Bass: ‘Go in a new direction’
Published 5:20 pm Saturday, October 8, 2016
Brian Bass is making his first run for elected office this year in a five-way race for the mayor’s seat.
Bass is a Suffolk native who traces his lineage back to the Nansemond Indian Tribe. He said he feels called in the same way the biblical Jonah was called to Nineveh.
“I guess Suffolk is my Nineveh,” he said. “I feel compelled to make a difference and help the city go in a new direction.”
After graduating from Forest Glen High School, Bass worked for about eight years at the Tidewater Research Station in Holland.
He then worked at International Paper for 15 years, until he got laid off in 2010 when the company closed its Franklin paper mill.
Having been an operator and a member of the mill’s safety team, Bass said he had heard multiple times, “You ought to teach,” after he trained a new employee to do something.
He took it to heart after he got laid off. He began pursuing an education career but found that too much of teaching is about paperwork and bureaucracy, not actually working with students.
So he took a different track, eventually receiving a degree in environmental studies from Ashford University. He currently works at Isle of Wight County Public Works as a construction inspector.
Bass has three primary goals if he is elected mayor — improve the educational system, boost the number of city staff and work on the appropriation of city funds.
Bass said all three of his children, two of whom are still in school, have grown up in Suffolk Public Schools. However, the city does not support education as much as it should, he said.
“We should be involved in our educational system, not just at graduation and ribbon-cuttings,” he said. “I think we can have some impact, but we’ve got to work together.”
Bass said he’ll work to improve the numbers of city staff, especially in key departments like fire and police. When there aren’t enough public safety staff, “you’re compromising not only their safety but also the citizens’ safety,” he said.
It’s not just front-line personnel, he added: “There’s a number of administrative positions that need to be addressed citywide.”
He also wants to improve the city’s appropriation of the funds it has and make it more transparent where money is going, he said.
Also on his list to tackle is growth planning. What’s being done now is not ideal, he said, and it’s already creating traffic congestion and other issues.
“Our population is going to increase by almost 30,000 in the next 25 years. If we continue the way we’re doing it, it’s going to be a nightmare,” he said. “I’ve heard some nightmare stories about how long it took somebody to get half a mile in the city of Suffolk.”

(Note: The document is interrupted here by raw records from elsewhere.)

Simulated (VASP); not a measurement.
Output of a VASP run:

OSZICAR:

Bass said he wants to ensure the city is using its Geographical Information System to track population growth. He also is in favor of protecting conservation areas and establishing a 30- to 50-year growth plan — more long-range than the current 20-year plan, which is reviewed every five years.
Bass said he believes a new mayor will be able to make a change on council that was started two years ago.
“We brought in a new city council, and things have turned,” he said, referring to three new council members elected in 2014. “If we had a new mayor and a couple of other offices, we would see tremendous strides in the city.”